Monday, September 17, 2012

17. Turn, Magic Wheel

By Dawn Powell 

Dawn Powell was a prolific and talented New York writer during the first half of the 20th century who had never really received the recognition she deserved in her lifetime.  Nevertheless, she was part of the literary “in” crowd, a beloved friend and drinking companion of many luminaries of her time.  By the time she died, almost all her novels were out of print and she languished in obscurity until some contemporary authors brought about a revival during the 1990’s and some of her novels were reprinted.

I had only recently heard of Powell when I came across a Goodreads article in which author Kate Christensen named Powell as one of her favourite writers:  “Her sharp insight into human nature is never moralistic or sentimental. She shows people as they are, not as she wishes they were or thinks they ought to be—she is never judgmental, but her eyes are gimlet and her tongue is razor sharp."
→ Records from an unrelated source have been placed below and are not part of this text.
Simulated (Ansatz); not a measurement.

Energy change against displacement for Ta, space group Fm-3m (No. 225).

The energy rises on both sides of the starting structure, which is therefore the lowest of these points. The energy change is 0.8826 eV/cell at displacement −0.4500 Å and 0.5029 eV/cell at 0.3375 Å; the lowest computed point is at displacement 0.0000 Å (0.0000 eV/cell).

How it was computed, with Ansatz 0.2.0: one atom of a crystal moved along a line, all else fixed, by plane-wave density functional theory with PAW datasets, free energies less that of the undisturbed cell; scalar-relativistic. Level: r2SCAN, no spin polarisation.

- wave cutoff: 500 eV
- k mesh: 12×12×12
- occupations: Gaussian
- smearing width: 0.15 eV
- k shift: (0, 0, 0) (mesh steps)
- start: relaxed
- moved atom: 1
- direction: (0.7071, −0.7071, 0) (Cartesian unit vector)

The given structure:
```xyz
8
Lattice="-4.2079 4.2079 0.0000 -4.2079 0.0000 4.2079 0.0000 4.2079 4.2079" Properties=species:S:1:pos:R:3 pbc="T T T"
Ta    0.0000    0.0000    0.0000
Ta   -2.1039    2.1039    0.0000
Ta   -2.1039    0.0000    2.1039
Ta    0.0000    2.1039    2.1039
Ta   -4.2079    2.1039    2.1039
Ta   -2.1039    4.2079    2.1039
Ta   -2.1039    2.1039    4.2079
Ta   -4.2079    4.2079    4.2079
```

Powell’s 1936 novel Turn, Magic Wheel, a social satire about the New York literary scene, became the first work that received both critical acclaim and reasonable commercial success.  Dennis Orphen is a young writer whose debut novel is a thinly veiled satire of the relationship between a Hemingway-like writer (Andrew Callingham) and Callingham’s first wife, Effie.  Dennis’ main motive for befriending Effie Callingham (nee Thorne) was to provide fodder for his writing material, but becomes conflicted when his novel is about to be released, as he realizes how much he has come to actually value his unique relationship with Effie Thorne.

Though it took me a little while to get into the novel at first, I ended up very much enjoying Turn, Magic Wheel.  There were some wonderfully brilliant moments of insight and there were times I felt like I was a part of that whole scene.  Take for example, the skewering of a rich but stingy patroness who loves to throw parties for “the freshest of public names”:

He recalled rumors that Mrs. Meigs prided herself on a perfectly delicious punch made of pure alcohol and grape juice, which she declared fooled everyone, and enabled her to entertain at very little expense. The result of this shrewd fooling was that guests were always prowling about the basement in a game she had never thought to invent but which was the life of her parties, namely the Scotch Hunt.  There was invariably some old family friend or an intuitive type who knew the hiding place and since her private stock was very good indeed little groups of guests were always clustered in the laundry leaning over the electric mangle or in the coal cellar or the cook’s bedroom, contentedly sharing a glass with no gaily embossed red rooster on its rim at all but more likely the plainest jelly glass or even a half-pint cream bottle.

Here is a wonderfully written 1936 NYT review of Turn, Magic Wheel:

...a barbed and immensely entertaining satire on a certain phase of New York's literary life. Read about the young publisher who discovered the possibilities of proletarian literature; read Miss Powell's analysis of how to write quaint little prosies for the "Manhattanite"; read her deliciously comic descriptions of night-club binges and literary teas. Miss Powell's wit, if somewhat overexuberant, has a peculiarly sharp and ruthless edge. She has some deadly things to say about the cormorant aspects of the intelligentsia, and though her actual story--despite its moving moments--is a little synthetic, her book as a whole rings savagely true.